Why would a student cheat?
In the past several years of teaching, I’ve changed the way I approach formative assessments in my AP United States History classes. This partly stemmed from the pile of homework and classwork I’d have to grade each week—everything from textbook outlines, key term definitions, and short answer writing responses. I’d get especially outraged when I came across an instance of cheating or plagiarism given the hours I devoted to grading student work. I asked myself, “Why wouldn't students dedicate as much time to learning as I did to grading?'”
One of the conclusions I landed on was the following: Students were so focused on not losing points and protecting their grade that they found shortcuts to getting the points for the assignment, while losing out on the learning the assignment was supposed to promote. That’s not to say that this is the only reason a student cheats on an assignment; procrastination and lack of time management play a role too. However, the reality was that a system meant to encourage learning actually did the opposite by creating punitive points deductions. I wanted to eliminate the fear that discouraged a student from trying on their own, and in its place create an environment that encouraged learning from mistakes.
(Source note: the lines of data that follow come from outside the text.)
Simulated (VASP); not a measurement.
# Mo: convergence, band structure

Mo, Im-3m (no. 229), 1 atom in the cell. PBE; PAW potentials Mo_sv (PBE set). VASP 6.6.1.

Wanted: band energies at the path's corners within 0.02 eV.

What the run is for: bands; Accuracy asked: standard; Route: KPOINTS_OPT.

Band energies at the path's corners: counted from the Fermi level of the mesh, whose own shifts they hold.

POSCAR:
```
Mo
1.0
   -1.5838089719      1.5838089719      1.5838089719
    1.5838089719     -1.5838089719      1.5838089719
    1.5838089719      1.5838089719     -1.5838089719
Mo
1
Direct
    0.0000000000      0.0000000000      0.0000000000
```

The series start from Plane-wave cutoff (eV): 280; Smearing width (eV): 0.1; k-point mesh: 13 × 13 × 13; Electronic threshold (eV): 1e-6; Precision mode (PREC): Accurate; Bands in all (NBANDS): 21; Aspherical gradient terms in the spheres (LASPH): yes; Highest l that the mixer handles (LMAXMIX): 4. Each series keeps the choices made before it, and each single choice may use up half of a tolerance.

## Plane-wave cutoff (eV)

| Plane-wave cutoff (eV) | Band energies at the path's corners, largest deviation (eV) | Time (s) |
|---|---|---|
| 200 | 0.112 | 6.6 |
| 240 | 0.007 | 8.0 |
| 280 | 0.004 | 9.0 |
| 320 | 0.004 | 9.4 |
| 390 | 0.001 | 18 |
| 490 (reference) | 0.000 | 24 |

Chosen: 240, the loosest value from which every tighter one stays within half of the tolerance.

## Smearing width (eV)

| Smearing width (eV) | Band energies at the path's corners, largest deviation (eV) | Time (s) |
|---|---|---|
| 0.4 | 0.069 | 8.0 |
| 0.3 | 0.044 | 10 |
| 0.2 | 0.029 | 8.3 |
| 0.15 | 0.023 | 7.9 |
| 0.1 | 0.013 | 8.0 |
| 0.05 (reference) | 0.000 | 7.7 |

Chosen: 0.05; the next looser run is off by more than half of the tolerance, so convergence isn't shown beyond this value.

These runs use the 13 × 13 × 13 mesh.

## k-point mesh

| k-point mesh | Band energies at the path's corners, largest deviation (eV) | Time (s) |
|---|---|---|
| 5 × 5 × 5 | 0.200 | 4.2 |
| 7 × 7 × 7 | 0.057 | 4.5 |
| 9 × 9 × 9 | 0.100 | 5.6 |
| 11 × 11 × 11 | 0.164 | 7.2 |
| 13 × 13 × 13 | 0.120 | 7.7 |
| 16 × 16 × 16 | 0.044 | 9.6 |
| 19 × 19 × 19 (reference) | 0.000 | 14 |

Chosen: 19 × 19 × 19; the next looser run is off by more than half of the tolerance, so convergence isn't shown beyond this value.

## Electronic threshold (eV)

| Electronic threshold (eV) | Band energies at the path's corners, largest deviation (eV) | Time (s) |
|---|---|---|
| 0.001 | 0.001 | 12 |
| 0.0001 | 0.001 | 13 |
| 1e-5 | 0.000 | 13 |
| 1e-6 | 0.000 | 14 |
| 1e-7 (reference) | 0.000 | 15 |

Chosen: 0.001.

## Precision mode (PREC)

A new setup for formative assessment
The first step I took was to modify the weight of the categories in my gradebook such that formative assessments only counted for 20% of the total grade. The new approach to formative assessment reduces the impact of a student’s homework by half compared to my previous weighting. The graded assignments in this category also allow chances for multiple attempts and learning. Students can redo nightly homework based on recorded lectures and submit online to receive full credit before the assignment deadline. Additionally, I give students full credit on the weekly reading questions for the first 4 weeks of school to give students enough time to internalize my feedback. And finally, I don’t grade the work students do in class.
For the ungraded classwork, Class Companion is an extremely helpful tool. Despite the work being ungraded, I didn’t want students to be left without feedback for the work they produce. Additionally, Class Companion can provide hints if the student is stuck, give individualized feedback to every student’s responses, and allow students to try again with the feedback it generates. I can review every attempt a student makes on the platform and address any disputes they have with the AI feedback.
Combined, Class Companion and the policy of not assigning points to classwork create an environment in which students are not afraid to answer incorrectly. The progression of their responses makes it clear that learning is a process, requiring various attempts and iterations. Yes, students can still cheat when they use the platform, by googling the question or asking another AI platform. The built in “pasting” flags on Class Companion help a teacher pursue a case of cheating if they believe it is warranted. But the incentive for cheating significantly diminishes when students can try multiple times or seek assistance from the Class Companion AI.
Making the change was not an easy decision to make. I initially feared that if students didn’t have the extrinsic reward of points for an assignment, they wouldn’t do it at all. However, that’s not what happened at all. Students still engage with the Class Companion assignments. They try multiple times until they get a correct answer on their own. Students even exhibit learning when they open a dispute against the AI and have to further defend their answer.
Overall, I am happy with the change. There’s always room for improvement, and even a case to be made that all formative work should be ungraded. That may be where my classes ultimately end up, but that also depends on what grading policies my school district will allow.
TL;DR: Stop assigning points for assignments that are meant to help students learn. Use Class Companion to give immediate feedback.